Bootstrap and Then Get Backed

In the business world, there are basically two ways to start a business. You can either seek venture capital or you can “bootstrap” it.


If you get venture-capital right from the get-go, then you are essentially speculating that you have a viable product, and so are the venture capitalists. In exchange for taking on the financing of such a high-risk endeavor, these investors own a substantial share in the company, and understandably retain a degree of control.

If you bootstrap your company, you retain the control and are forced to grow organically. The downside of course is that it is difficult to scale because you lack resources to build out your product and its infrastructure.

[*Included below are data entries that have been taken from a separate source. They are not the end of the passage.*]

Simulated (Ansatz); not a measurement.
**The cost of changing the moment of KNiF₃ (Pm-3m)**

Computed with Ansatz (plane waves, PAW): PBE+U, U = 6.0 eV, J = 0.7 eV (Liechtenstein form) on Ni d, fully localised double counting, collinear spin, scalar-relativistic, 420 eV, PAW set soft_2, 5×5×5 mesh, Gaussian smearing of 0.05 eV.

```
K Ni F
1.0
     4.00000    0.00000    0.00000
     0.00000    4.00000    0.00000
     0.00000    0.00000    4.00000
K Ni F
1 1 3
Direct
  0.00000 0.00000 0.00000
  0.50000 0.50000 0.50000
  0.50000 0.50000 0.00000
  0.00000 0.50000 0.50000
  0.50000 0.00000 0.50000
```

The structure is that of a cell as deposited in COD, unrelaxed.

Entrepreneurs who opt for bootstrapping essentially are forced to reinvest any revenues back into the business and forgo personal salaries—not to mention the salaries of would-be employees. This is a recipe for 20 hour work days and potential burnout. The trade-off however is full ownership, full control, and full rights to the profits, should they come.


There is also of course a hybrid approach. Most entrepreneurs are now recommending this third way. You bootstrap your venture until such a time as you have paying customers. These paying customers prove the viability of your business model, the desirability of your product, and “product-market fit”. This proves to venture capitalists that your business is worth investing in.

Those who bear the risk bear the responsibility and can be rewarded if the effort is a success.


Okay, church planting.

How many church plants are “bootstrapped”? Not many. If such church plants are on anyone’s radar, they are seen as rogue upstarts, rather than scrappy startups. Especially from the perspective of historic, established denominations this is simply not the proper way to start a church.

How many church plants are funded by the ecclesiastical equivalent of venture capitalists? At least in my tradition, almost all of them. There has recently been a move towards dividing the funding burden between denominations, outside individuals and churches, and the contributions of the core group. But, other than his tithe, when does the church planter ever truly have to put skin in the game?


Increasingly however, we are seeing small, scrappy, bootstrapped missional communities pop up. They are led by missional pioneers. Some are seminary-trained, and some are not. They start off looking like missionally-engaged home Bible studies. Then they look like house churches, but with an aim for significant penetration into a particular culture. They ultimately look to scale into something like what we would recognize as a “church”.

What is our fear of such church planting endeavors? Are we afraid that these church planters will “go rogue”? Do we dislike being out of control as denominational leaders?


Why don’t we spend a significant amount of time training scrappy bootstrap church planters rather than spending enormous amounts of money sending under-equipped, no-skin–in-the–game church planters parachuting into some field?

Why don’t we train these bootstrapped church planters, and then pour funding into their church startups once they’ve begun to show the promise of significant fruitfulness?

This seems to me to be the way of the future. Not the end of denominations. Not the going rogue of church planters. But a sensible, post-Christendom approach to the partnership between church planters and those who train and back them.

And then, if Jesus should grant fruit, we all get to celebrate.